(L)ong-term unemployment is elevated for workers at every education level… while there is considerable variation in long-term unemployment rates across groups—which is always true, in good times and bad—the long-term unemployment rate is substantially higher now than it was before the recession started for all groups. The long-term unemployment rate is between 2.9 and 4.3 times as high now as it was six years ago for all age, education, occupation, industry, gender, and racial and ethnic groups. Today’s long-term unemployment crisis is not at all confined to unlucky or inflexible workers who happen to be looking for work in specific occupations or industries where jobs aren’t available. Long-term unemployment is elevated in every group, in every occupation, in every industry, at all levels of education.
Elevated long-term unemployment for all groups, like we see today, means that today’s long-term unemployment crisis is not due to something wrong with these workers, it is due to the fact that businesses across the board simply haven’t needed to significantly increase hiring because they haven’t seen demand for their goods and services pick up enough to warrant it.

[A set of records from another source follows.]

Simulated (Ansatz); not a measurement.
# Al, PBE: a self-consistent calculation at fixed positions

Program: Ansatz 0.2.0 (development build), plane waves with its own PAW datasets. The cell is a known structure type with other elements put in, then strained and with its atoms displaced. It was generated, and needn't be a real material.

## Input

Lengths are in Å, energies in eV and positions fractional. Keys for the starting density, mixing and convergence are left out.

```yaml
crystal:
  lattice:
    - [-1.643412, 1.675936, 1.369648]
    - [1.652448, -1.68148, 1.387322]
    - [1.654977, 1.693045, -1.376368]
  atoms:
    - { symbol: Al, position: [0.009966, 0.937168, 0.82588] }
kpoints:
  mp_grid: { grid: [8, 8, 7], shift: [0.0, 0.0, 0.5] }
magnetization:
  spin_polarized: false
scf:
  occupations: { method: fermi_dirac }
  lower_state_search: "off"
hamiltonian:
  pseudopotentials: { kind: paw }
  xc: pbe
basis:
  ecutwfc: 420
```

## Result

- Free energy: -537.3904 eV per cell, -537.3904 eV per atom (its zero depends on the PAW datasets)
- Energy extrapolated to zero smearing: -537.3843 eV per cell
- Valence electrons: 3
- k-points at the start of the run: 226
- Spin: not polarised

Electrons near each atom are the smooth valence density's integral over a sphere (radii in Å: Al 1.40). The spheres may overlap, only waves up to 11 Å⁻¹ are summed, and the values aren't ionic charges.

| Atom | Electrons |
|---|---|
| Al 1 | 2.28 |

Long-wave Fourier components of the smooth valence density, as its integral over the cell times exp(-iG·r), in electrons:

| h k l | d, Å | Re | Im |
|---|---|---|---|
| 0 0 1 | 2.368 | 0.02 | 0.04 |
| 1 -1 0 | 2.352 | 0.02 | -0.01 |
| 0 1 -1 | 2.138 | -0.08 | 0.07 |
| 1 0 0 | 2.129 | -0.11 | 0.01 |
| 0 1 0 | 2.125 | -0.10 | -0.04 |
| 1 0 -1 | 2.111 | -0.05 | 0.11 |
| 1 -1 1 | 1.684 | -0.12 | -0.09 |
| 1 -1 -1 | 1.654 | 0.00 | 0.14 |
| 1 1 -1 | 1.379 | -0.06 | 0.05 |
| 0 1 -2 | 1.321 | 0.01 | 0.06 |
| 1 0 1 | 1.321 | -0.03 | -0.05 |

Nevertheless, Congress allowed federal unemployment insurance to expire at the end of 2013, and over two million workers have lost their unemployment benefits since then. In the first sign of progress in months, yesterday the Senate reinstated a temporary five-month extension of federal unemployment insurance. It will, however, face an uphill battle in the House. In considering this measure, the House should not ignore the fact that our long-term unemployment crisis is not the fault of individual unemployed workers failing to exert enough effort or flexibility in their job search. It is instead due to more than six years of weak hiring on the part of businesses, who simply don’t need more workers because they don’t have enough demand for their products.